[ExI] Future of Humanity Institute at Oxford University £1 million grant for AI
J. Andrew Rogers
andrew at jarbox.org
Fri Jul 3 19:23:38 UTC 2015
> On Jul 3, 2015, at 5:15 AM, BillK <pharos at gmail.com> wrote:
> Elon Musk funds Oxford research into machine intelligence
The list of what was funded is interesting:
Reading over the abstracts, it appears the selection bias in who submitted proposals creates a disconnect between assumptions about the state-of-the-art and actual state-of-the-art. In at least a few cases, the researchers are insufficiently familiar with the domain they are nominally researching as evidenced in the abstract.
The following are two examples of what I mean. I do not mean to single anyone out in particular, nor do I care per se, these just happen to be areas I know (too) well.
Katja Grace (related to this work: http://aiimpacts.org/tepsbrainestimate/ <http://aiimpacts.org/tepsbrainestimate/>)
This project relates to estimating AI transition timelines based on improvements in computer science and hardware to “aid in evaluating the probability of discontinuities in AI progress”. It mentions using traversed edges per second (TEPS), a supercomputing benchmark, that actually is a good proxy for AI-like computational capability.
The TEPS benchmark is *evidence* of a severe discontinuity but ironically that is not recognized. Nothing in literature will allow you to replicate the published TEPS performance. The algorithm family used, developed in 2008, is several orders of magnitude beyond the published state-of-the-art and only a few people know how it works. There was an independently developed algorithm family in 2009 that is two orders of magnitude more efficient than the mystery algorithm used in TEPS benchmarks, so a discontinuity beyond *that* too, but there is virtually no evidence that it exists unless you know what you are looking at because they are not marketing supercomputers.
Core computer science is advancing rapidly but little of it is occurring in academia or is being published. There have been many large discontinuities in computer science over the last several years evidenced by their effects that have largely gone unnoticed because it was not formally published. A model of AI transition timelines that is oblivious to the current rate of change in non-published computer science as evidenced by effects is going to generate a misleading model.

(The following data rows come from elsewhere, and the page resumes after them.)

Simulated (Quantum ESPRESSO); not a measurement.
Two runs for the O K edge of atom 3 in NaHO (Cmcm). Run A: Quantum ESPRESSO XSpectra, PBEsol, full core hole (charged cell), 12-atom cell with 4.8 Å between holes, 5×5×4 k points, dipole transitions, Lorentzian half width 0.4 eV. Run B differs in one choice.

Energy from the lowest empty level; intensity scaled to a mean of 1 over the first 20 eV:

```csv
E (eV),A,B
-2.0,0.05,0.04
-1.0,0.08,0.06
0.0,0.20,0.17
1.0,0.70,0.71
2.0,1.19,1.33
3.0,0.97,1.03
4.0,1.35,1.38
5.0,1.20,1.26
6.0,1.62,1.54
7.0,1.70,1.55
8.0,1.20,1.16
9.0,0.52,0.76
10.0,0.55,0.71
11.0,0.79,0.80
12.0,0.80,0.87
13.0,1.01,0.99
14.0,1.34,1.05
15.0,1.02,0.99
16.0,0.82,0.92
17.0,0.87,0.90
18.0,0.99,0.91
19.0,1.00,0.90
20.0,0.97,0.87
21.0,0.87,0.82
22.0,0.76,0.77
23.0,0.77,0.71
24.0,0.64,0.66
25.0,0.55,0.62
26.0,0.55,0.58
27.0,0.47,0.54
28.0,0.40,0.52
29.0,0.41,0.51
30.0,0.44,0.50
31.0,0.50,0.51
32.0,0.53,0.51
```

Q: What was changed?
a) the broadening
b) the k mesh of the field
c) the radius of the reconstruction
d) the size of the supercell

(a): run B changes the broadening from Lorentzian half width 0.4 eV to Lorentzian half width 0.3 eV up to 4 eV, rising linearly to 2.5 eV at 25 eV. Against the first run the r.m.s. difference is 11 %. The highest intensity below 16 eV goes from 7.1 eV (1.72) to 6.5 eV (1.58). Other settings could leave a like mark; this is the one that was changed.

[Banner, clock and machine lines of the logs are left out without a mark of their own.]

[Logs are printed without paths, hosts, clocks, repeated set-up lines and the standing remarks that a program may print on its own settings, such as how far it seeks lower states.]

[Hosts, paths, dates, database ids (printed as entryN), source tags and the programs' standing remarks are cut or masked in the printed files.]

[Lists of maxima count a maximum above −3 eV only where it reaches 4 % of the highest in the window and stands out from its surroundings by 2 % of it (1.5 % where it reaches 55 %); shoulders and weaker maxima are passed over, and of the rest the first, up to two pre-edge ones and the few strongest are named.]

“Our project seeks to develop algorithms that learn human preferences from data despite humans not being homo-economicus and despite the influence of non-rational impulses. We will test our algorithms on real-world data and compare their inferences to people’s own judgments about their preferences."
This has been done at spectacular scales for a couple years now. No assumptions about individual human decision processes are made at all, each person is the sum of their observed behaviors learned over long periods of time in various contexts. Contextual values and preferences are derived from that, both individually and in aggregate. Doing these types of studies in a way that produces robust and valid results is beyond non-trivial and highly unlikely to be achieved by someone who is not already an expert at real-world behavioral induction, which unfortunately is the case here.
Some of the funded projects seem quite reasonable but the list reflects either an overly limited selection to choose from — fishing in the wrong pond — or a naivete on the part of the selectors as to the state of some of these areas. The absence of people doing relevant advanced computer science R&D in the list is going to produce some giant blind spots in the aggregate output.